Picture, if you will, going back in time to your local movie theater in the middle of January 1978. You choose a movie of the time that you’re interested in seeing, such as The Bad News Bears Go to Japan, Coming Home, Corvette Summer, Ice Castles, Same Time Next Year, Thank God It’s Friday, or Sgt. Pepper’s Lonely Hearts Club Band, to name a few. There’s probably some successful holdovers from 1977 still playing, such as Saturday Night Fever, Close Encounters of the Third Kind, or that game-changing blockbuster that’s still electrifying audiences, that little science fiction film called Star Wars.
You sit down with your overpriced Coke and bag of popcorn, and several movie trailers play before the start of the movie. Among those trailers, this one plays…
Everyone begins to cheer around you, and maybe some people even get up and leave, having been fully satisfied with the teaser trailer and not caring about the feature film to follow. That’s all there is to this trailer, just the sky and a listing of the actors, and that logo blazing across the screen. And not even one piece of footage from the film whatsoever.
It’s the middle of January, and the film has another eleven months before it opens in theaters. And yet everyone’s appetites is more than whetted, because they know that Superman is coming.
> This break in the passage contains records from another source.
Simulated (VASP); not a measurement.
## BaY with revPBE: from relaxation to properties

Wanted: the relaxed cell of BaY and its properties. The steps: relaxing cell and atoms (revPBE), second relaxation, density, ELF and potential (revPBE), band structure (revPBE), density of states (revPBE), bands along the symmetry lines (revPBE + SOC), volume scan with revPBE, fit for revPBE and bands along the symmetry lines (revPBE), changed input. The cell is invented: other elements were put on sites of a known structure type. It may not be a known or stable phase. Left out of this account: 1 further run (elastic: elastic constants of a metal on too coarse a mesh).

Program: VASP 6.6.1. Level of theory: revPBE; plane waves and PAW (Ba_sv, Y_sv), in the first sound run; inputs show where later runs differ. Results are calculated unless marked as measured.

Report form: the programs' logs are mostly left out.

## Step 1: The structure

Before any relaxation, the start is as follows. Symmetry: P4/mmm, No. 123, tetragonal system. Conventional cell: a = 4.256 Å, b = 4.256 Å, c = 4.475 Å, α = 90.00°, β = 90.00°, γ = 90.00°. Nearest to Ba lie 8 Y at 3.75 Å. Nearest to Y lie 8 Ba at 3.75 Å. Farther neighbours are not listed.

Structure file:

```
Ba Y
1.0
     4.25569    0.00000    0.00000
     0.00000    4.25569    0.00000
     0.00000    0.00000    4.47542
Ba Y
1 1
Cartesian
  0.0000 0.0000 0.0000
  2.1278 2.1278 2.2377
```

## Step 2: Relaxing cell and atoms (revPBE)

So what made this teaser trailer so successful?
It was the usage of a piece of film footage that was shot from the head of an airplane soaring through the clouds that began to generate excitement and anticipation for the film, the thought of flying through the air. According to Tom Mankiewicz, in the 2001 documentary Making Superman: Filming the Legend, “Richard Greenberg, who’d been hired by Dick (Donner), found this wonderful piece of footage which was taken from the nose of a jet flying through clouds. Audiences were just cheering. And it made everybody feel so great.”
In his book The Making of Superman: The Movie, David Michael Petrou recounted how the months of production on both Superman and Superman II had led to countless amounts of tensions among the cast and crew, and a death and a near death on the Air Force One set. But, as Petrou pointed out, “spirits lifted later in the week as word reached Pinewood that the teaser was already running in theaters in America and receiving highly enthusiastic response.”
It was the sweeping cast credits that blazed onto the screen over the clouds. Never in the history of cinema had a film had so many cast credits zooming onto the screen in succession like that. As Marc McClure recounted, “Greenberg later adapted the trailer’s title design for the film’s innovative opening title sequence.”
And then there was the S shield.

This version of the S shield had been designed only a few years earlier and had become the most recognizable version of the Superman shield in not only comics but also in pop culture in the 1970s. So when the teaser trailer featured the S shield streaking across the screen, it didn’t need to tell the moviegoers much else about the movie. That logo simply said it all. The animation of the logo would be the same as it would appear in the final film and numerous other trailers and TV spots, although at different varying speeds.
The final piece of the trailer was the title logo itself. Greenberg incorporated the comic book style logo that had graced many issues of the Superman comic book for decades, but even then it seemed to be a relic of the past. This new version of the classic story needed something new, something captivating, something that would usher in a new era for the character. It would take several months before that logo would be unveiled to the public. To this day it is synonymous with the film itself.


I never saw that teaser trailer in the theaters. It wouldn’t be until the special edition DVD release in 2001 before I would have a chance to see it for the first time. But even then, the minimalist approach worked. To this day it ranks alongside the teaser trailers to Gone With the Wind, Citizen Kane, and the 2009 Star Trek as one of the best trailers to use this “less is more” approach without spoiling any final footage within the trailer. More movie trailers could learn from this approach.